This business-process model transformation feature ensures that both process models and UML models are traceable. These models show broad process outlines, functional requirements, and eventually the elements that actually make up the software artifacts under construction. IBM states that the UML Transformer allows developers to:

  • “Produce a clear set of development plans.

  • Link UML Models to BPM Process Models.

  • Model business-software systems in UML using six different visual-diagrams: Class, Use Case, Sequence, Collaboration, State, and Activity.

  • Transform common elements between UML Models and BPM Business Process Models.

  • Use Sequence and Collaboration diagrams to see the system's objects, the messages among the objects, and the system's logic flows.”

IBM provides full J2EE support for BPEL generation and execution from process models with IBM WebSphere Business Integration Server Foundation V5.1 (WBISF),[3] a follow-on product to WebSphere Application Server Enterprise V5.0. It is used in conjunction with WebSphere Studio Application Developer (AD) Integration Edition V5.1 to build and deploy BPEL processes with a run-time environment for BPEL execution. These products run on Windows, Linux, IBM z/OS and OS/400 for execution.

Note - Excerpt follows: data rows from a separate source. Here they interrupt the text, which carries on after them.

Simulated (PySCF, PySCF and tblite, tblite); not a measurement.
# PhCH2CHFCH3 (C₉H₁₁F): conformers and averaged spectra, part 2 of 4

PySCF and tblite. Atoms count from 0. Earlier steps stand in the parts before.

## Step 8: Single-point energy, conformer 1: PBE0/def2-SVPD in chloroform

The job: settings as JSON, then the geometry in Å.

A drag-and-drop design tool is provided by Process Choreographer in WebSphere Studio Application Developer to visually define the sequence and flow of business processes, with compensation support for transaction “roll-back” of loosely-coupled business processes that cannot be undone automatically by the application server. Tools are provided for defining, executing and managing business rules – organizing business rules into logical categories using business rule enterprise java beans. The support for volatile business rules includes the ability to update business rules at run-time without the need to bring the application or the server down.

WBISF also includes WebSphere Business Integration Monitor, which is a “real-time monitor that utilizes visual dashboards to provide a dynamic view of business processes, for business performance management and improved decision making.” As summarized by IBM:

“WebSphere Business Integration Modeler is a state-of-the-art product used to define, model, analyze, simulate, and report business processes extending WBISF with business tooling to visualize process impact for today's competitive global marketplace.”

Back to Contents

Oracle BPEL Server

Oracle offers the Oracle BPEL Process Manager[4] to automatically generate executable Business Process Execution Language (BPEL) code from process models. Based on the J2EE environment, it includes a drag-and-drop visual process designer with support for Web Services, Java Message Service (JMS) and Java Connector Architecture (JCA). It includes UDDI and Web Services Inspection Language (WSIL) browser support.

The Oracle BPEL Process Manager offers support for BPEL 1.1, with state and content management: it stores the state of long-running transactions for asynchronous message processing. Support is provided for parallel processing, exception management, events, notifications and version control. It automatically maintains full audit trail information, with both a graphical and textual representation of process status and history.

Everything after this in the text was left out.